Kentucky’s education chief points to funding shortfall for school districts in current academic year
FRANKFORT, Ky. (AP) — Kentucky’s education commissioner on Tuesday pointed to an estimated $40 million shortfall in funding to school districts and said officials are looking at ways to fill the gap.
Education officials are working with legislative budget committee chairmen and the state budget director on funding options to “minimize impacts” to public schools, Kentucky Education Commissioner Robbie Fletcher said.
His warning comes two weeks before the state’s Republican supermajority legislature reconvenes in February. Lawmakers met for four days early this month, then returned home for the rest of January — the customary schedule for their 30-day sessions in odd-numbered years. Legislators passed a two-year state budget in 2024, but they can reopen the budget to make changes during this year’s session.
Legislative leaders did not immediately respond to emails to their offices Tuesday seeking comment on the projected funding shortfall. It comes as a student-led lawsuit seeks a ruling that the state is failing in its constitutional duty to provide all Kentucky schoolchildren with an adequate and equitable education.
Fletcher on Tuesday pointed to an estimated $12 million shortfall in so-called SEEK funding for Kentucky’s school districts in the current academic year. The Support Education Excellence in Kentucky, or SEEK, program is the state’s main funding formula for public K-12 schools. The formula includes a base per-pupil allocation, as well as additional funding for transportation costs and special-needs students.
“While we know this estimated shortfall is critical to our public schools, it is important to keep in mind that it represents 1.43% of our overall SEEK funding of $2.7 billion,” Fletcher said.
SEEK shortfalls occurred four times in a 14-year period stretching back to the 2010 fiscal year, he said.
On Tuesday, Fletcher also pointed to estimates of “an additional shortfall of $28 million for funding to public school districts that is specifically conditioned on the availability of funds,” he said.
Fletcher stressed the complexities in developing a two-year state budget for school funding. It involves collecting data to project property values, enrollments and special-needs student populations. The information is sent to lawmakers as they craft the next two-year state budget.
“But these projections are always estimates using the best data available at the time,” the commissioner said. “If estimates are too low, a funding shortage is always a possibility.”
His comments on the projected funding shortfall come as the student-led lawsuit claims the Bluegrass State has been backsliding for years since the state enacted education reforms.
The students, who attend high schools across Kentucky, say they want to hold the state accountable for what they see as its shortcomings in guaranteeing a quality education — regardless of whether a child lives in an affluent or impoverished school district.
Plaintiffs include the Kentucky Student Voice Team, consisting of about 100 students statewide who attend public schools. Some of its members are plaintiffs. Defendants include the top leaders in the Republican-dominated legislature, the state Board of Education and the state education commissioner.
The lawsuit seeks to reopen the case that led to a landmark 1989 Kentucky Supreme Court ruling that the state’s K-12 system was inequitable and inadequate and ordered the legislature to fix it.

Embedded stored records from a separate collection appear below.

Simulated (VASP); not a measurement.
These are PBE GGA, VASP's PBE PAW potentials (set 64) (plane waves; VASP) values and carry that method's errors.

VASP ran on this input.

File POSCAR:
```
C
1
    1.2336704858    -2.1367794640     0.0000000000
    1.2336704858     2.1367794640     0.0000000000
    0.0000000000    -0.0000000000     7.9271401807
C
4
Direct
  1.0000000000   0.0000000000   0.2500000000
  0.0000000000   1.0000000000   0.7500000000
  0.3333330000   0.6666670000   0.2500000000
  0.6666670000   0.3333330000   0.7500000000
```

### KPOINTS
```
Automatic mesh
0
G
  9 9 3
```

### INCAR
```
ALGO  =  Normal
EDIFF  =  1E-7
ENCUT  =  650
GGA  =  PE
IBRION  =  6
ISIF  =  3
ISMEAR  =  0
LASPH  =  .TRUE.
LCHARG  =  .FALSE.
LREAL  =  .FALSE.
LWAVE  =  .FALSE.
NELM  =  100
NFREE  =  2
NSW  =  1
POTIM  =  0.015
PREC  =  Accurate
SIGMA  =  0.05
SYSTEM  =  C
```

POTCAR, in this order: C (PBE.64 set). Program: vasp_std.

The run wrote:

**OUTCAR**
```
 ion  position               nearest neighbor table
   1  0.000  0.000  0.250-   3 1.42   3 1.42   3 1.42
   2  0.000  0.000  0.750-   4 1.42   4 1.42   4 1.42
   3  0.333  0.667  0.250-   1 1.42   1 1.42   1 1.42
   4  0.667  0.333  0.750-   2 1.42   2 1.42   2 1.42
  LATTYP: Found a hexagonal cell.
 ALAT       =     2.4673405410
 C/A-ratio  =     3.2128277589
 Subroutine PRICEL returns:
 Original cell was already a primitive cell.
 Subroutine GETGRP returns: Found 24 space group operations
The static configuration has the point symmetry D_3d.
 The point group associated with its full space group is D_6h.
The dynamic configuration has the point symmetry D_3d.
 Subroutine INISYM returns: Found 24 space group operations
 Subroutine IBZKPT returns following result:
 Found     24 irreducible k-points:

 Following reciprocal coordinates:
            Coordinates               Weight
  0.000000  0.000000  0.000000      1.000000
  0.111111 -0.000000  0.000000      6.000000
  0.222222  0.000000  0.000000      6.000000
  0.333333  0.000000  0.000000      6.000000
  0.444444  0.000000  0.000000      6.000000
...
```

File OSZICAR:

The result, a year later, was the Kentucky Education Reform Act, which reshaped the foundations of education, including a new school funding formula the new lawsuit says increased funding for all students and aimed to ensure equity in funding among school districts.
In the past two decades, however, the state has failed to maintain adequate base funding amounts, putting a heavier financial burden on districts, the suit says. The result, it says, is a gap in per-capita spending between the poorest and wealthiest districts that exceeds the disparities deemed unconstitutional a generation ago by the state Supreme Court.